In Russia, those who know him and his work burst with emotion over Yuri Temirkanov and his future with the BSO.


November 10, 1997|By Kathy Lally | Kathy Lally,SUN FOREIGN STAFF

ST. PETERSBURG, Russia -- Yuri Temirkanov comes to the Baltimore Symphony Orchestra musically nourished and inspired by St. Petersburg, a tortured soul of a city built upon bones, forever swathed in mysterious fog, a place of poets and revolutionary passion.

He came to this imperial city as a child, sent from the wild Caucasus, where he was born an ethnic Kabardian. His homeland was a mythic place, where the Greeks sought the Golden Fleece and Prometheus was chained to the mountains.

Little wonder, then, that music-lovers and musicians reach for the word "emotion" in describing what happens when Yuri Temirkanov -- who was anointed less than two weeks ago as the next music director of the Baltimore Symphony Orchestra -- stands before an orchestra and raises his hands.

"It's difficult to find words when you speak about art," says Georgy A. Prazdnikov, a gray-haired professor of philosophy, as he settles into a seat in the Shostakovich Philharmonic Hall. "Temirkanov understands the composer's concept, and he has the ability to express every detail.

"It's very seldom you get such pleasure from the small parts, and often you don't hear some of the small flutes. With him, you hear everything. He has the ability to translate his emotions to the orchestra itself."

Prazdnikov is about to listen to the St. Petersburg Philharmonic Orchestra play Mozart's Symphony No. 41 followed by the 60th anniversary performance of Shostakovich's Symphony No. 5. Temirkanov directs the orchestra and will continue to do so after he succeeds David Zinman at the BSO in 1999. He is in San Francisco on this night, preparing to stage the Russian opera "Eugene Onegin," and the orchestra is led by another well-known Russian conductor, Rudolf Barshai.

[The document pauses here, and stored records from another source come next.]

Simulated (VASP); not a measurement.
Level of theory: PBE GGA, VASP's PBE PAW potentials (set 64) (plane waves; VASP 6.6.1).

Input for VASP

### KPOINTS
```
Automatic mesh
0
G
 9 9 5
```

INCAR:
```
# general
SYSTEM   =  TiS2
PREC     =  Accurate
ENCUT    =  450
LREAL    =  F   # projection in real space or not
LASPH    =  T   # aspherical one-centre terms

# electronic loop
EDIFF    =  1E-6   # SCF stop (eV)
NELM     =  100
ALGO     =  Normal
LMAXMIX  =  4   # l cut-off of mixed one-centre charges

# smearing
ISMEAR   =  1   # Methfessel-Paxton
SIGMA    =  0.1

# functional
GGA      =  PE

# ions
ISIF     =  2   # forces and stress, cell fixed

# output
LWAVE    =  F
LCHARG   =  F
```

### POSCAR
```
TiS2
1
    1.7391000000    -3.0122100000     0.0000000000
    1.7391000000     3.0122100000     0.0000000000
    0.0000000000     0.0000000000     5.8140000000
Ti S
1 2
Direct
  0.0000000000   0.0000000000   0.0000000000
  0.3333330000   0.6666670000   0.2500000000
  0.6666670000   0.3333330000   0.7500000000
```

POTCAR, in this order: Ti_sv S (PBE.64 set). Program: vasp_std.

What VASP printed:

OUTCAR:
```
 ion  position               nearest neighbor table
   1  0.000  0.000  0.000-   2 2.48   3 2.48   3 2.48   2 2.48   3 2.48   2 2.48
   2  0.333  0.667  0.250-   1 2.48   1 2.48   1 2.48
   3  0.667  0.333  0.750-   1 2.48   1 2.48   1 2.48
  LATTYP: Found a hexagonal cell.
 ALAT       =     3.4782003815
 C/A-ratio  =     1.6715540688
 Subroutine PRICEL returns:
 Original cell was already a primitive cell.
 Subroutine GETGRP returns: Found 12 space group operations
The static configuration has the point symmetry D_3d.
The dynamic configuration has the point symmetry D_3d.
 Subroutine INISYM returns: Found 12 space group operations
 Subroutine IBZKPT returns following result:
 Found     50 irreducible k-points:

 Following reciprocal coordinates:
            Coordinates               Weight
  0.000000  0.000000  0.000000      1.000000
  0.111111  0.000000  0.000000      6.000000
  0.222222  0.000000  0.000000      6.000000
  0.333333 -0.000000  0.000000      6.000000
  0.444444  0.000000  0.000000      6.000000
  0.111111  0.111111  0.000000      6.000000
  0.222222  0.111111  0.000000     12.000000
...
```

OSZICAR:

Prazdnikov, who has been coming to the hall since childhood, vividly recalls Temirkanov conducting a performance of "Eugene Onegin" here in the 1960s. "I remember I was suddenly attracted to him," he says. "I remember how the musicians looked at him, enthralled. When he conducts an orchestra, the orchestra is playing for him, into his hands."

Most residents of this city have been thrown into poverty since the fall of the Soviet Union. St. Petersburg was deeply dependent on the military-industrial complex; workers at some defense plants haven't been paid in two years. Everyone says no one can afford to go out anymore.

And yet all the red-velvet chairs are filled in the glorious hall named after Dmitri Shostakovich. Students ring the balcony, some of them standing, transfixed by the music. St. Petersburg considers this orchestra the best in Russia, and music-lovers here say the hall's acoustics are among the finest anywhere.

The Great Hall is lined with marble columns. Enormous chandeliers sparkle from the ceiling. Anton Rubinstein, who organized the Russian Musical Society in 1859, put on numerous concerts here. The dancer Isadora Duncan made her Russian debut on this stage.

Shostakovich, who studied at the same St. Petersburg Conservatory that trained Temirkanov, performed his symphonies here. Perhaps none was more emotional than the concert of Aug. 9, 1942. The St. Petersburg (then called Leningrad) Philharmonic played Shostakovich's Leningrad symphony for the first time that day as German troops, a few miles away, fired on the city.

That symphony, Shostakovich's 7th, came to represent a heroic people, with an unimaginable capacity for suffering. Encircled by a German blockade for nearly three years, the city refused to give up. Nearly a million people died, from bombs and starvation.

Peter the Great's city

Peter the Great built St. Petersburg, which celebrates 300 years in 2003. He was a visionary with great talents and beautiful dreams, which he carried out cruelly. He forced serfs from all over Great Russia to build the city that sprang from his imagination. Hundreds of thousands of them died as he flogged them along, always demanding more. When he ordered stone, he wanted all of it; for a few years, it was illegal to build anything of stone elsewhere in Russia. His city took it all.

The city inspired Pushkin, Russia's greatest poet. Raskolnikov, the protagonist of Dostoevsky's "Crime and Punishment," skulked through its streets.

Its musicians were known everywhere: Glinka, Mussorgsky, Rimsky-Korsakov, Prokofiev, Stravinsky. So were its revolutionaries. Here, the Bolsheviks seized power and created the Soviet Union.

Temirkanov transmits a nearly mystical feel for the city and its great musical traditions, says Alexei Bogorad, in his second year playing the viola with the orchestra.

"The hall, the city, the orchestra, Temirkanov, it all flows together," says Bogorad. "You feel it at once. He has great energy and feeling for this orchestra and city."

Lev Klyuchkov, concertmaster of the St. Petersburg Philharmonic, stands on the edge of the platform. It is intermission, and the audience has applauded Mozart's 41st enthusiastically.